Now take the switch and hook about six inches of three colored wires to it. I hooked red to the center lead, then I flipped the switch body so it's perpendicular to the board. I hooked black to the top lead and green to the bottom.

While you're at it, let's prepare the switch to be mounted in the SC case. It should have a large flat washer and a smaller star washer. Remove all the hardware from the switch body, then place the flat washer on followed by the star washer and one of the nuts. Leave the nut loose until you have the wires connected to the switch.

Once the wires are connected, lay the switch and the SC board back into the case. Cut the red wire so that its long enough to solder to the remaining anode. Strip and solder it there.

Cut the green wire so that it can reach pin 13 of the component bank at U6. You can sloder to the component's lead if you wish. Strip and solder.

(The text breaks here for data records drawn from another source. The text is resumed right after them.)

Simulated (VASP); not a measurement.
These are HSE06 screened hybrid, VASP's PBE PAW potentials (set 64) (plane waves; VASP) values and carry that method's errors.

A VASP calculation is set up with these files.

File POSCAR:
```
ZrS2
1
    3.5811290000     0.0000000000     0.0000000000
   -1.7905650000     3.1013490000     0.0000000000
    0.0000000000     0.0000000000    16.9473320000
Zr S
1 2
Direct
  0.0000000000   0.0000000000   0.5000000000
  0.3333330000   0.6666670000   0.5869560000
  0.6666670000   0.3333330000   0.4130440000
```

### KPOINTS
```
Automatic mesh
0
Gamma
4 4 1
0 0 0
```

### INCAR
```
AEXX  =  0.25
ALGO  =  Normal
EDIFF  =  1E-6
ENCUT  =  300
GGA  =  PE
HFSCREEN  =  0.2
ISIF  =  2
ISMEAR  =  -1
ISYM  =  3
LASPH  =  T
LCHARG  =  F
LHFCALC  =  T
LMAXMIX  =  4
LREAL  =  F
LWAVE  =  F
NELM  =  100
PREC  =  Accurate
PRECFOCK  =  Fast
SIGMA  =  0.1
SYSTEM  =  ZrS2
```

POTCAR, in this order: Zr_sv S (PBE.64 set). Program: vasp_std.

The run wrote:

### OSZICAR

Cut the black wire long enough to reach pin 27 of U5. Once again, strip and solder.

 

Now for the testing:

 

With all of that done, you're ready to test the mods. Plug in the Supercharger, then connect the fluke leads on either side of the resistor so that the black lead is hooked near U3 and the red near U5. Set the fluke to measure DC volts, then hit the Atari's power. You do not need to set DevOS to play a 2600 game, just hit the power. (If you don't know what DevOS is, then you don't have to worry about this.)

The Supercharger will power up. If the screen is normal, then everything is good so far. Check the voltage on the fluke. If it's between 0 and 2.5, then you're good. If the screen is NOT normal, then the voltage you're measuring is probably too high. Take another 20K resistor from the pack and solder it in parallel to the first one. I literally mean that, solder them so that it looks like current should flow through BOTH resistors (because if you do this right, it will). Try it again. The voltage should be lower this time, too.

 

Now let's hook the SC to your sound source. You know the drill, set volume and tone controls to max, then play the file. MAKE SURE to reset them when you are done!

Flip the switch so that its lever is toward the component side of the SC board. You should be able to load a Starpath game into the supercharger and play it normally. If it crashes at any point, flip the switch and try again. I used Escape From the Mindmaster. It will crash just after the title screen if the switch is wrong. If that happens, flip the switch back and try again. The Starpath game should load and play correctly.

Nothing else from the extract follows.